Protecting chickens from predators is one of the biggest challenges a backyard chicken keeper faces. The best offense is a good defense and knowing the basics of coop security is essential to keeping chickens safe from harm. The following are my best recommendations for predator-proofing chickens based on my experiences.
1. Don’t allow Chickens to Roost Outside
Chickens are most vulnerable when they are asleep and many chicken predators are active at night, making the inside of a locked coop the safest place for them. Teaching chickens to return to the coop at night is best done from the time they first take up residence in the coop, but they can also be trained at a later date if necessary. Read about Coop Training, here.

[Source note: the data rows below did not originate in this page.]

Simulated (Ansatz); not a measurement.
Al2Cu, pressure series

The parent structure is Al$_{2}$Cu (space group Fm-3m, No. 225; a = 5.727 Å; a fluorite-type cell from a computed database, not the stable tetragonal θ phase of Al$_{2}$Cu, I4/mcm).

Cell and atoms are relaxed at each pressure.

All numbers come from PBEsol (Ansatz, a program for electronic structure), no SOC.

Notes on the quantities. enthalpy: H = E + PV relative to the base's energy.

2. Never Rely on Chicken Wire for Safety
Chicken wire is meant to contain chickens, not to exclude predators. A hungry raccoon can defeat chicken wire as easily as opening an envelope. Hawks can reach in through chicken wire with their talons, pulling a bird to its death. Never rely on chicken wire as a safety fencing.
3. Install ¼ inch Hardware Cloth Liberally
Snakes and members of the weasel family can get into the coop through very small openings, devastating a flock in very short order. Using hardware cloth, cover any opening in the coop and around the run that is greater than ¼ inch. All windows should be secured with hardware cloth. Window screens will not keep predators out. Screws and washers should secure the hardware cloth to the structure, not staples.
My chickens free-range all day and the coop doors are left open. The eastern rat snake in this video slithered into the coop nest box for a three egg lunch. He was scared off into the woods from whence he came. The only way to keep snakes out of the chicken coop completely is to secure it day and night with 1/4″ hardware cloth at every possible access point into the coop and run.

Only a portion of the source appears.